The entire eastern edge of Vietnam rolls into the South China Sea and the country has its white sand beaches and golden resorts scattered up and down this lengthy littoral. But a trip to Vietnam is not so much about a cruise through China Beach as it is about seeing Hanoi, Ho Chi Minh City, Hoi An and Hue, and the towns and villages in between that preserve the history of the country in its many eras.

Hanoi is known for its French colonial charm, its temples and pagodas, its urban sophistication and its labyrinthine Old Quarters. Ho Chi Minh City is very much a modern urban sprawl, a business city with pockets of European charm along the muddy Mekong. Both cities have their “must” museums that shed valuable light on the region’s history and especially on the “American War” as it is called there. In between is the port city of Da Nang and then the nearby historical towns of Hue and Hoi An that served as the seat of the Mandarin culture that dominated Vietnam for much of the last millennium. Other notable spots include Sapa, where nearly three dozen hill tribes make their home, the beach resort hamlet of Nga Trang and the scenic highland hideaway of Dalat.

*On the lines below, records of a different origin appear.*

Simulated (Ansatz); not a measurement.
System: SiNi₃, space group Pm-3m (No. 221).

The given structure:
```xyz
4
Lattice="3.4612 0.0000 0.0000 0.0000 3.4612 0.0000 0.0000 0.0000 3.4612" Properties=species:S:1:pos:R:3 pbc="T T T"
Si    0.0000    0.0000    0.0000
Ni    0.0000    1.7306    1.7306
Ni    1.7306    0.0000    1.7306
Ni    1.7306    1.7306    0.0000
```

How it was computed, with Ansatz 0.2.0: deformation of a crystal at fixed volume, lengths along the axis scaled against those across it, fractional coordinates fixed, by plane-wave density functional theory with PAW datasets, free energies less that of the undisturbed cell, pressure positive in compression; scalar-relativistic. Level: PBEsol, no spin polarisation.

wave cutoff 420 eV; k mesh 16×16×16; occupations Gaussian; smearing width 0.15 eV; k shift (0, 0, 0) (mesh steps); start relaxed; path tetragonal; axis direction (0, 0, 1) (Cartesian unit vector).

A visit to Vietnam could and should be at least two weeks to take advantage of the history, the beauty and the variety of adventures this destination has to offer.

Hanoi was bombed to bits during the “American War” but much of the colonial element was spared as were several historic temples and neighborhoods. Among these was the venerable Old Quarter—an area defined by narrow winding streets filled with museum-quality souvenirs, unusual clothing stores and silk shops, elixir vendors, chestnut and soup sellers, handmade puppet theaters and mid-19th century architecture. Travelers will enter via Hoan Kiem—the Lake of the Restored Sword and its legendary Chinese Bridge and island temple dedicated to the ancient and wise turtle that supposedly lives in the lake.

A 10-minute cab ride away finds Ba Dinh Square, also known as Ho Chi Minh Quarter. It’s an area of magnificent French-era pavilions and residences and also the resting place for Ho Chi Minh, who departed in 1969 but whose embalmed body never left the neighborhood. His mausoleum attracts the crowds, who must dress conservatively and may not carry anything inside. They are hurried past the glass sarcophagus by unsmiling guards given the task of tending to tarryers. Afterwards, the curious can wander the house where Ho lived, and see his favorite cars and typewriter, and the room where he slept.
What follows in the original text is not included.